Tokyo ward tests metaverse office for disabled, seeks full support by FY 2028






This image provided by the Edogawa Ward Office shows the general information counter at its “metaverse ward office.”


TOKYO — Tokyo’s Edogawa Ward is trialing a virtual ward office in the metaverse, aiming to offer administrative services for people unable to visit the real-life office.


In the “metaverse ward office,” local residents can use their avatars to move around inside a virtual municipal hall, which is designed like the real one, after accessing the virtual space from the ward’s website. The ward aspires to make the service fully available to all residents, covering all of its departments by fiscal 2028.


Starting Sept. 20, some local groups of people with disabilities have been allowed to complete procedures and seek consultations at the ward’s department of welfare for the disabled through the metaverse. The initiative, which is rare nationwide according to the ward, ultimately aims to provide administrative services equally to all, including those who find it difficult to come to the ward office for a variety of reasons.
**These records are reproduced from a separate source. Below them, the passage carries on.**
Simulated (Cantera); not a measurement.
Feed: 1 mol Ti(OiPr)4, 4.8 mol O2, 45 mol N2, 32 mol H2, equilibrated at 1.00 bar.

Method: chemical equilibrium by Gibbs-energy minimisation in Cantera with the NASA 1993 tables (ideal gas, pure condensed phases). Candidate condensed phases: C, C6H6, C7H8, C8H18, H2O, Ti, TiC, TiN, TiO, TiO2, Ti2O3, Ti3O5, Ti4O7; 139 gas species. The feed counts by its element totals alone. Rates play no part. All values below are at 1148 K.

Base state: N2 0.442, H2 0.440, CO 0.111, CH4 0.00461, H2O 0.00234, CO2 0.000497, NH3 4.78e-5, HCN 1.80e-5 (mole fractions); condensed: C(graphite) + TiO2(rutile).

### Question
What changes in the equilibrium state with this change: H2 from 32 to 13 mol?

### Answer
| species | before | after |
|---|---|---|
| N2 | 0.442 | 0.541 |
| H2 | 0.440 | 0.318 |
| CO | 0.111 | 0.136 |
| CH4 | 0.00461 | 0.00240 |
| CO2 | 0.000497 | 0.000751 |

During the test phase, the virtual office is only accessible to some groups of people with disabilities as designated by the ward. Inside the virtual office are a general information lobby and a consultation room staffed with the ward’s department of welfare for the disabled. Users can exchange messages through audio and chats.


The ward has been digitizing various procedures in a bid to make its services equally available without physically visiting the office to all residents regardless of where they live and whether they have disabilities. Of the 2,697 procedures offered by the ward, 1,112 have already been digitized. Further, online consultations are available at 103 of the ward’s 139 departments offering consultation services.


The trial launch of the metaverse office is part of this policy. After applying user requests taken during the experiment, the ward aims to make the metaverse service available in all departments and to all ward residents by fiscal 2028, when the municipal government buildings are scheduled to be relocated.


Meanwhile, the ward intends to ask the national government to allow procedures that currently require physical visits for legal reasons to be completed entirely online.


Ward Mayor Takeshi Saito told a press conference, “We hope to bring about an ‘ultimately barrier-free’ system where everyone, including those with disabilities or unable to leave their bed, can receive services of the same quality through the use of the metaverse ward office.”